Title: A Wilderness of Error: The Trials of Jeffrey MacDonald

Author: Errol Morris

Genre: Nonfiction: Crime: True, Nonfiction: Biography, Nonfiction: Historical: Crime

Status: Dropped @ 50%

Rating: .5/5

Sypnosis: Academy Award-winning filmmaker and former private detective Errol Morris examines the nature of evidence and proof in the infamous Jeffrey MacDonald murder case

Early on the morning of February 17, 1970, in Fort Bragg, North Carolina, Jeffrey MacDonald, a Green Beret doctor, called the police for help. When the officers arrived at his home they found the bloody and battered bodies of MacDonald’s pregnant wife and two young daughters. The word “pig” was written in blood on the headboard in the master bedroom. As MacDonald was being loaded into the ambulance, he accused a band of drug-crazed hippies of the crime.

So began one of the most notorious and mysterious murder cases of the twentieth century. Jeffrey MacDonald was finally convicted in 1979 and remains in prison today. Since then a number of bestselling books—including Joe McGinniss’s Fatal Vision and Janet Malcolm’s The Journalist and the Murderer—and a blockbuster television miniseries have told their versions of the MacDonald case and what it all means.

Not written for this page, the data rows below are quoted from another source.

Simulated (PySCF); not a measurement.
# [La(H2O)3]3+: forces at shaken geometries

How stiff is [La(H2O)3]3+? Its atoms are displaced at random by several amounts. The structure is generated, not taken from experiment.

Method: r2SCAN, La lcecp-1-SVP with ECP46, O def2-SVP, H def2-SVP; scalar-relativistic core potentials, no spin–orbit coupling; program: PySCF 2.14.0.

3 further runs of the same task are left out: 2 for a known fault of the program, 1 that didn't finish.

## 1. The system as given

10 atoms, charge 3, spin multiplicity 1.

Errol Morris has been investigating the MacDonald case for over twenty years. A Wilderness of Error is the culmination of his efforts. It is a shocking book, because it shows us that almost everything we have been told about the case is deeply unreliable, and crucial elements of the case against MacDonald simply are not true. It is a masterful reinvention of the true-crime thriller, a book that pierces the haze of myth surrounding these murders with the sort of brilliant light that can only be produced by years of dogged and careful investigation and hard, lucid thinking.

By this book’s end, we know several things: that there are two very different narratives we can create about what happened at 544 Castle Drive, and that the one that led to the conviction and imprisonment for life of this man for butchering his wife and two young daughters is almost certainly wrong. Along the way Morris poses bracing questions about the nature of proof, criminal justice, and the media, showing us how MacDonald has been condemned, not only to prison, but to the stories that have been created around him.

In this profoundly original meditation on truth and justice, Errol Morris reopens one of America’s most famous cases and forces us to confront the unimaginable. Morris has spent his career unsettling our complacent assumptions that we know what we’re looking at, that the stories we tell ourselves are true. This book is his finest and most important achievement to date.

Review: This book should have been titled A Wilderness of Disappointment.

I grew up in Ft. Bragg, North Carolina, as a kid. I have even seen the house as it lay inhabitable. It's windows are bordered up and with the exception of the neighbors next door, you would think the entire thing was not even creepy looking. There was talk about reopening the apartment but I can only surmise that there was an outpouring of 'nos' from the upper ranks. The last I heard (from my nephew's friend) is that Castle Drive is now currently a community place. I don't even think the road exists anymore.

Digressing from this, this book is nothing like Fatal Vision and its evidence pretty much falls flat
when stacked against the novel. To me, every bit of it held no substantial material against Joe McGinness's novel. I even felt like this should have been placed as some sort of nerd's fanfiction story because it seemed to focus more on the writer than it did on MacDonald.

Honestly, if he wanted to prove his point, he should have worked on more of his evidence and should have someone reading this information prior to going to press that would have saved the author. It may have helped him strengthen his resolve and given the power to his thesis. Otherwise, this book is flat, smoke and mirrors, and not worth the read.

I don't recommend this book to anyone. I would say read Fatal Vision before trying to read this nonsense.